Greasby, Wirral

Four pieces of carved chert from the Graseby site in Northern Wales.

Worked chert from the Greasby site that was brought from North Wales.

 

The earliest known human settlement in Merseyside has been found at Greasby, Wirral. It dates from approximately 7000 BC. National Museums Liverpool archaeologists excavated the site between 1987 and 1990. The site was found during a programme of fieldwalking.

The site was probably a base camp belonging to a family, or several families of hunter-gatherers during the Mesolithic period. These people lived by hunting wild animals and gathering wild plants, nuts and berries. However, only burnt hazelnuts had survived on the site.

As well as base camps like the Greasby site, these people would have had several smaller camps around the region. These would have been overnight camps for hunters, sites where animals were killed and butchered and hunting stands.
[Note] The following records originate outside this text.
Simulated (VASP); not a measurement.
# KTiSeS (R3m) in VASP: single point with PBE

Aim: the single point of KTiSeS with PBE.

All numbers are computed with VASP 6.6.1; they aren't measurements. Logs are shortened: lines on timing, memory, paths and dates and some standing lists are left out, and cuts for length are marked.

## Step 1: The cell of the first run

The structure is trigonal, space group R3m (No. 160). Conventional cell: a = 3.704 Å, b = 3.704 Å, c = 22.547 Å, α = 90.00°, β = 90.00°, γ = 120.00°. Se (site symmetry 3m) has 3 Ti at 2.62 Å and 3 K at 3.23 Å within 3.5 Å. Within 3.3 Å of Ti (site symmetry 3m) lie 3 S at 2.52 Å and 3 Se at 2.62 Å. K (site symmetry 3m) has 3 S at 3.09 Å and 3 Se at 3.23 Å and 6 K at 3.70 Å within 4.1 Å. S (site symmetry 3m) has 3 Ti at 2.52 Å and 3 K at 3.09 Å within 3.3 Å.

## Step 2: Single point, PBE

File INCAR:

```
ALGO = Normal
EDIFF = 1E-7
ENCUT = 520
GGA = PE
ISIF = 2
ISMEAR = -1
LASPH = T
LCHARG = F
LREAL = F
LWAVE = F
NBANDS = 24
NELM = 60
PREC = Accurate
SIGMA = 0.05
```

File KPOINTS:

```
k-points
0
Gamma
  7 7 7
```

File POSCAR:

At Greasby there is archaeological evidence for the mobile nature of their lives. Nearly all the tools are made of chert, a type of stone which only occurs naturally in this region in north Wales and the southern Pennines. This means that these people must have spent part of the year in north Wales. Perhaps a hunting expedition brought the stone back with them to their base camps. The sea-level at that time was much lower than it is today so it was easier to cross the River Dee into north Wales.

Men farming the fields

The evidence at Greasby consisted of a hearth or fireplace and a series of pits which may have been used for storing food and later rubbish disposal. In one small pit, under some pebbles at the bottom, we found a little group of pre-shaped stone pieces. These were ready to be made into arrowheads, or microliths. There were many different types of stone tools. They could have been used for activities such as food preparation, bone/wood working or hunting. One small area may have been associated with an episode of stone working, probably by a specialist flint knapper. There was also a square area of packed stone pebbles which may have been the basis of a working area, perhaps for the preparation of food or other materials. The evidence suggests that people might have stayed here for several months at a time.

Although there are many such sites on a low sandstone hill in Greasby, this is the only one that has been excavated. Prehistoric hunter-gatherer groups must have returned time and again to this same area perhaps over hundreds of years. The place may have had a special meaning to them. Several miles away, at Thurstaston, overlooking the present Dee estuary, there is an even denser concentration of stone tools. This represents another important area for similar occupation episodes of this period.